I have a form set up with the following fields: Date Time, ID, and Address. This form auto assigns each entry a unique id string (U_ID) and then this data is later output to a csv with headers and rows something like this:
Date Time ID U_ID Address
9/12/13 12:07 13 adfasd 1345 Wilson Way
9/12/13 13:45 8 jklj 1456 Jackson Hollow
9/13/13 14:55 13 klidh 1345 Wilson Way
9/13/13 15:00 8 ikodl 1456 Jackson Hollow
I am looking for a way to remove duplicate submissions by those with the same ID via Python Script, while maintaining the rest of the data in the row. Ideally I want to keep only the first entry associated with the ID in the csv file.
The output should look something like this:
Date Time ID U_ID Address
9/12/13 12:07 13 adfasd 1345 Wilson Way
9/12/13 13:45 8 jklj 1456 Jackson Hollow
So far I'm stuck at:
import csv
with open('/Users/user/Desktop/test.csv', 'rb') as f:
r = csv.reader(f)
headers = r.next()
rows = [(Date Time, ID, U_ID, Address) for Date Time, ID, U_ID, Address in r]
clean = [row for row in rows if row[1] != '#N/A']
clean2 = list(set(row[1]))
This gives me a list with only the unique values for ID, but I'm not sure how to recover all of the other data associated with the rows for those values.

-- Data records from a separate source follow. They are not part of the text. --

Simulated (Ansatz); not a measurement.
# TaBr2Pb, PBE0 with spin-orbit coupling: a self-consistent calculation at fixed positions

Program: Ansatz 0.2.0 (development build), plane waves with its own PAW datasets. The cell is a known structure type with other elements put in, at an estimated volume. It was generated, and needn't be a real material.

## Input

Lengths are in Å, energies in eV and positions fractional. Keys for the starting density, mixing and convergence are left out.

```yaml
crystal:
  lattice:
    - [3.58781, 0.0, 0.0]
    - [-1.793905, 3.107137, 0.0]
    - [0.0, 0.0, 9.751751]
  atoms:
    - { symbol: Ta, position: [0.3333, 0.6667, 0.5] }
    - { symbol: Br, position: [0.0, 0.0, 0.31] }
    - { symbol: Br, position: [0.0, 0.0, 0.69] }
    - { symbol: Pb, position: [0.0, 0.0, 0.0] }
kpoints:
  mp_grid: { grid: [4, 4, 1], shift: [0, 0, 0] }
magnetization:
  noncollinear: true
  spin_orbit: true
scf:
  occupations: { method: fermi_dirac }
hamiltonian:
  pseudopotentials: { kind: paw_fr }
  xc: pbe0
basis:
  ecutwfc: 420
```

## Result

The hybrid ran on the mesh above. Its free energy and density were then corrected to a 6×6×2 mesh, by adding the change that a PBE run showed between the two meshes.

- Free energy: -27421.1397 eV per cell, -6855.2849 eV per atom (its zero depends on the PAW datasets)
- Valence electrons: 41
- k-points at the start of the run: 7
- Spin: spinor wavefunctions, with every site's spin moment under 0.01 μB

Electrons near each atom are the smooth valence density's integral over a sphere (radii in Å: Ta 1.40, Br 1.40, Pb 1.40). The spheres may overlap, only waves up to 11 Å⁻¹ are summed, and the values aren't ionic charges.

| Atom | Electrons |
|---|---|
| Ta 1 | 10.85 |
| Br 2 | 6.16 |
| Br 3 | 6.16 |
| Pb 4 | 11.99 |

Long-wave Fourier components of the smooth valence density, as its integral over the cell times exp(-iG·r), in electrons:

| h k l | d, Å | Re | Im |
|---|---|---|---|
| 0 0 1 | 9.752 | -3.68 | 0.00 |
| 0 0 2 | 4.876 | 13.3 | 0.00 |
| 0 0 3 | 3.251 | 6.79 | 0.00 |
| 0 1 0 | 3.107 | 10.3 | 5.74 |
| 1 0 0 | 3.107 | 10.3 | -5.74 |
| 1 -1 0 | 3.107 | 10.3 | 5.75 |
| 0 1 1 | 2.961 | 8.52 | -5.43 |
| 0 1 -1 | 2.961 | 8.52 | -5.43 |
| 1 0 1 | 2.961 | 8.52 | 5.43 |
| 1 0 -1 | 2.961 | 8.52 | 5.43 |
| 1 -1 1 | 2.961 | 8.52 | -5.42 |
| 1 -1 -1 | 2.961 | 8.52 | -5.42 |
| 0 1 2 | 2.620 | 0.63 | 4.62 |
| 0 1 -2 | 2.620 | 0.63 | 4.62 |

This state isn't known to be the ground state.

As stated if I can get the earliest submission as well, that would be wonderful, but honestly any unique submission by ID should do.
Thanks for reading!
Take a look at pandas, this is how you would do it:
import pandas as pd
pd.read_table('test.csv')\
.drop_duplicates(subset=['ID'])\
.to_csv('output.csv', index=None, sep='\t')
output.csv:
Date Time ID U_ID Address
9/12/13 12:07 13 adfasd 1345 Wilson Way
9/12/13 13:45 8 jklj 1456 Jackson Hollow